I danced naked as a stream of water crashed against my chest. I gyrated in the steamy heat to the rhythm of the music. I leaned forward and flipped my wet hair against my back. I glided my hands along my wet skin. I swung my hips. I belted the lyrics.

I lathered. I rinsed. I repeated.

But as I stretched my naked leg over the small hurdle at the edge of the bathtub, reaching for my towel, something terrible happened. In the words of Don McLean, it was “the day the music died.”

I threw it to its death. I watched in horror as it fell into the water with a loud crash. I could hear it struggle to make a faint sound over the loud rush of water. I reached in to save it, but it was already too late. The faint whisper had been silenced. The words “water-resistant, not waterproof” from the instruction booklet flashed in my head.
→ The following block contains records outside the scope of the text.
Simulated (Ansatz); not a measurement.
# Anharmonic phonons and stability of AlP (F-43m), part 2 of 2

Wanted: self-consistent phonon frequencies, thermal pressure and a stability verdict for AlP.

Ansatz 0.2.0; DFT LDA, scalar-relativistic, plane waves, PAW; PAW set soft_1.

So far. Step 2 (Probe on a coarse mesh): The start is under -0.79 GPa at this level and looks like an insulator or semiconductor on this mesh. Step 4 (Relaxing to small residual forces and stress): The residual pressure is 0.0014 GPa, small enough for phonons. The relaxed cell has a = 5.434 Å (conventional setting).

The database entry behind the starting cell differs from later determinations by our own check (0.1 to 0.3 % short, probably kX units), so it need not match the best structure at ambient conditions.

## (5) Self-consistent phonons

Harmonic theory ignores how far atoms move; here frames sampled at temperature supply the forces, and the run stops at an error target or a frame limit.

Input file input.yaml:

It was a violent death. The shower CD player crashed against the sides of the fiberglass tub like a canoe in rough waters crashing against the rocks. The base was torn from the bottom and the speakers were clogged by the heavy rain of my shower head. I watched as the digital numbers of the radio station changed by themselves, climbing higher and higher, unaccompanied by any sound from the radio.

With my best Baywatch babe moves, sans the red bathing suit or my towel, I rescued the CD player from the cruel sea of my bathtub. I shook water out of its clogged speaker lungs with pulsating force. I pressed my ear against the speakers for a sign of life. I threw my bathrobe around myself and flung open the door, rushing to my room for some new-battery-CPR.

It was all in vain. The CD hung out of the clear sliding door to the CD player like the tongue out of a mouth suffocated by water. I dried Aretha Franklin’s Greatest Hits with the bottom of my plush white terry cloth robe.

Some people have their morning coffee; I had my shower CD player. I’ll always remember the good times we shared together.

I know you’ve sung into your hairbrush in front of the full-length mirror in your room or danced to the radio in your underwear. I say, why stop there? Why just lip-sync like your favorite vocally challenged pop-star when you can explore your full pop-star potential? Go all out.

Britney Spears and Christina Aguilera choose on any given day which parts of their bodies they want to cover with little scraps of cloth. Why be half-naked when you can be entirely naked and dripping beads of water? It’s a competitive job market. Show ’em what you’ve got.

And why lip-sync? Britney can’t sing; you shouldn’t worry about that either.

Now, the one thing most pop stars can do is dance. You may have heard the quote “dance like nobody’s watching, and love like it’s never going to hurt.” I can’t promise that love’s never going to hurt, but unless you know something about your roommate that I don’t, nobody’s watching if you’re dancing in the shower.

Some people need a little intoxication to loosen up. I just need a little sleep deprivation. Unfortunately, this is also the factor that led to the drowning death of my favorite appliance.

This wasn’t the first time my shower, with a little help from my fatigue-induced lapse in judgment has yielded disastrous consequences. Last year, I had begun my shower only to realize that my feet felt a bit squishy. I looked down and realized that I had failed to take off my slippers and the soft fabric had filled with water like two pink, fuzzy sponges. That was the end of my slippers.

There are always some setbacks on the rocky road to fame.

Let go of your inhibitions. Go wild. Just make sure you’re completely naked and out of the way of any major appliances.